If you’re able to see the breakdown in a customer relationship before it completely crumbles, you and your team should propose personalized solutions to fix the issue and offer your customer support to bring them back to your brand.

3. Quickly respond to customers.

One of the reasons you might lose customers is a delayed response time. An obvious strategy to fix this issue is to make it a priority to respond to customers quickly.

Joel Wolfe, president and founder of HiredSupport.com, says, “Customers value being heard, and part of being heard is being heard right now. And not being heard tomorrow or two days from when the initial complaint was made. That further deteriorates the customer relationship you’re trying to salvage.”

The longer you and your team wait to respond to their queries, the higher the chance a customer will be unsatisfied with your company.

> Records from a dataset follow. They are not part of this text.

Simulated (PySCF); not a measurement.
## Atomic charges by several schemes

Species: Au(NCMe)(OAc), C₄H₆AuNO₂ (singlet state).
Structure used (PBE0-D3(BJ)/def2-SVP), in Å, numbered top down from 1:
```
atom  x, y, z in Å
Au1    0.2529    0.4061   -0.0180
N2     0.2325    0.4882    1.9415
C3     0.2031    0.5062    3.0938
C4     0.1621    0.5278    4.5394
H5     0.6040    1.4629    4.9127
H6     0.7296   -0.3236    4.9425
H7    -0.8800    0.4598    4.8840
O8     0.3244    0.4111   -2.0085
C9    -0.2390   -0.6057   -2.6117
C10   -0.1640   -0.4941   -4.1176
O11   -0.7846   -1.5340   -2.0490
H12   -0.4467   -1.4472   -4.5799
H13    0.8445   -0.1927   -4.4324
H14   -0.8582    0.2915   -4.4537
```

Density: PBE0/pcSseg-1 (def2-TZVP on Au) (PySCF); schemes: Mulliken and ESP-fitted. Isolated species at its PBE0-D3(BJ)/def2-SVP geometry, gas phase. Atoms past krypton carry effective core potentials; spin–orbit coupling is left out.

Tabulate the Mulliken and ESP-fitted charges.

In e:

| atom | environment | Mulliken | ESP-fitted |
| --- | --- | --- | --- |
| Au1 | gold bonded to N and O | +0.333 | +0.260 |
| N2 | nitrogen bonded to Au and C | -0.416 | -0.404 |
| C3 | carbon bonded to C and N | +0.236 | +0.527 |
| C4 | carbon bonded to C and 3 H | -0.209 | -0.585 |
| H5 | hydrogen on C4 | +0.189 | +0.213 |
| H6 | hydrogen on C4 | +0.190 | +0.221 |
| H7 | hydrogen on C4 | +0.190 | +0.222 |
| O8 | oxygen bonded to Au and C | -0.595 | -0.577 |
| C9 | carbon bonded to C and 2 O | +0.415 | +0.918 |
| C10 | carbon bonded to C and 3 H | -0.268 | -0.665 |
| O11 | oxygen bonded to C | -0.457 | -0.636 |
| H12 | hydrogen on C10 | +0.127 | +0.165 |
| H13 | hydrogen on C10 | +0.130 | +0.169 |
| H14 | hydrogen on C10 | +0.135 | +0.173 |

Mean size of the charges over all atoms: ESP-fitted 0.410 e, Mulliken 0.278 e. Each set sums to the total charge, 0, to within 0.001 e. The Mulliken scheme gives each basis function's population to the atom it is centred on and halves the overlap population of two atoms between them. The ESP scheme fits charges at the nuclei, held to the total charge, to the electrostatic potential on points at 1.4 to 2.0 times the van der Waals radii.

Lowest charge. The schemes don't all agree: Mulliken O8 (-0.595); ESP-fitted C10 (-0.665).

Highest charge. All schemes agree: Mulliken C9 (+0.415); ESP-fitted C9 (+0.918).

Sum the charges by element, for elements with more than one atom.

4. Ensure your team is on the same page.

Remember how we mentioned that overpromising and underrepresenting your product or service are two reasons you might lose customers? There is a way to mitigate those issues to keep your clients with your company, and that is to ensure that every member of your company, whether that’s customer success or your receptionists, is on the same page.

Mike Bonventre, an entrepreneur and business consultant, suggests that customers leave a company because “the employees that are doing the job are not in sync with sales.”

In other words, your customers receive conflicting information from one department to another. This leaves the door open for overpromising or underrepresenting your product or service.

You can mitigate this by training your departments on the features and benefits of your product or service so that only accurate information is passed on to your clients.

5. Treat all customers as a priority.

This goes without saying, but your customers are your most important priority. Without customers, your business is sure to go under. However, one way to retain your customer base is to make your customers feel like they are your and your team’s top priorities.

Mike Bonventre says, “Forget about the money. Every minute you are thinking about money, you’re not thinking about providing customer service. Remember your priority.”

Mike’s suggestion might seem to go against the grain, but when your customers are your first priority, you can be sure you’re providing them with the best customer service possible. Customers who are satisfied with your customer service are likely to stay with your business.

Plus, happy customers are also more likely to tell others about your brand.

It’s important to take the time to understand why your customers are leaving and what you can do as a team to bring them back. To learn more about customer retention and strategies you can implement today, check out our free library of customer retention resources.

Implementing a Retention Strategy to Stop Churn

Losing customers can feel as if it’s the end for your business. While losing clients certainty impacts your revenue, it doesn’t have to be the end for your company. With the right strategy in place, you can recover from it.